I bought a Garmin Forerunner 405 about a month ago and using it for my rides and runs. I previously used a polar HR monitor which obviously didn't have the GPS features of the garmin but did give a read out of calories burned. I've noticed a discrepancy between the total calories burned for the same ride between my garmin and polar. For example, for a 90 min ride and a AHR of 150 my garmin calculated that I burned about 150 calories more than my polar.
I was wondering which (if either) is more accurate and why there is such a difference?
Heart rate really can not be converted into calories burned. You must know that different people have different max heart rates. So if you have 2 riders of equal weight riding next to each other and they both are at 60% of max HR but one is at a HR of 120 and the other is at a HR of 100 does that mean they are burning different amounts of calories? This is an easy example.
Take a really fit professional rider. He is riding up a 7% grade at 10 mph at a 140 HR. A recreational rider of the same weight is going up the same grade at 5 mph with a 150 HR. Does that mean the recreational rider is burning more calories?
The notion that HR can be easily converted into calories burned is absurd. For any company to put a "calorie burned" reading on its equipment borders on the fradulent. I will temper this a bit in saying that the consumers want to be lied to because they want the feature, goofy or not.
As others have said, they can't be compared and they are both bogus. Having said that, using one device consistently will give you a relative flavor of calories burned, one day to the next. My polar 720i has a fitness level test that you do, and they then base the calories burned on that.
If you are trying to count calories, use the lowest one (garmin or polar) or use one of the many online calorie burned estimators that are out there.
The notion that HR can be easily converted into calories burned is absurd. For any company to put a "calorie burned" reading on its equipment borders on the fradulent.

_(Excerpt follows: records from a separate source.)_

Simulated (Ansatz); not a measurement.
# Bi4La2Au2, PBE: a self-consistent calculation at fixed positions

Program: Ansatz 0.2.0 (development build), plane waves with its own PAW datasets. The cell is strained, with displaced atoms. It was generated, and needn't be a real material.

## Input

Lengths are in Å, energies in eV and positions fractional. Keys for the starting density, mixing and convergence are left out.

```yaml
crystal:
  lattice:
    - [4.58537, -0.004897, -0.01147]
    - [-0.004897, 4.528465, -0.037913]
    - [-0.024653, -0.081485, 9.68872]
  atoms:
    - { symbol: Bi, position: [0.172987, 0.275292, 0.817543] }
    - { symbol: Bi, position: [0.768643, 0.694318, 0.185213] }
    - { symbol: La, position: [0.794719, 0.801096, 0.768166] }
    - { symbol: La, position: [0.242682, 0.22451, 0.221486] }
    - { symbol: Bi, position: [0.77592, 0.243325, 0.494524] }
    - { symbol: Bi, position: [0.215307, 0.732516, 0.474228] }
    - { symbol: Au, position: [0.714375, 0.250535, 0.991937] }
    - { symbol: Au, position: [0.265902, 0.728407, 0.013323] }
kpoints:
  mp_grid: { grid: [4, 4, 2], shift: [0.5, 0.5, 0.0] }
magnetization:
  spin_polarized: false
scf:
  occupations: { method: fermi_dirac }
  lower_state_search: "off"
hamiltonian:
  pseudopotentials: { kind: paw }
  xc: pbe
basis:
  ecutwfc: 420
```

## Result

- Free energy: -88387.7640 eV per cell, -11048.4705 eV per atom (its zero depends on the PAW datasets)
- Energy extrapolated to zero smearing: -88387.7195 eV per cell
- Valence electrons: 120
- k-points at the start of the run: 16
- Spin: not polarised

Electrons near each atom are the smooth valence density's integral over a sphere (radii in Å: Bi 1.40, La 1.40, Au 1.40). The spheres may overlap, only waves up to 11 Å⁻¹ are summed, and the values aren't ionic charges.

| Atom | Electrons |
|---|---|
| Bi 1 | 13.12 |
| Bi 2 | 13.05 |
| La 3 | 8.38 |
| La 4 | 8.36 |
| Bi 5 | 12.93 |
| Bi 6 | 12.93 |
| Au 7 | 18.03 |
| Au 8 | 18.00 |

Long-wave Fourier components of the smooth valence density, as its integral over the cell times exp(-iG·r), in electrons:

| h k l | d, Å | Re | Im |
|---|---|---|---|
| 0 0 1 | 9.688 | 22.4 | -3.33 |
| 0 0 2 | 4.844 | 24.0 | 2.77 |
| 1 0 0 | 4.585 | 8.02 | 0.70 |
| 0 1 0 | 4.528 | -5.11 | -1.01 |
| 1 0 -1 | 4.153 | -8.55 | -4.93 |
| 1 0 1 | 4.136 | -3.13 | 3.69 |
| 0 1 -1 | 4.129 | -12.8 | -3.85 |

It's not absurd. Lab tests have found good correlation between caloric expenditure and HR. The conversion factor used by your HRM may not be perfect but it is reasonably consistent and, in many cases, is the best way to estimate the amount of calories burned for a particular exercise.
My HRM is consistently within about 15% of calories estimated by power output while cycling. Not perfect, but it is consistent and close enough for my needs. It's impossible to precisely know how many calories you use each day but an HRM will help you determine a reasonable estimate that can be adjusted based on your actual weight gain/loss and knowledge of your caloric intake.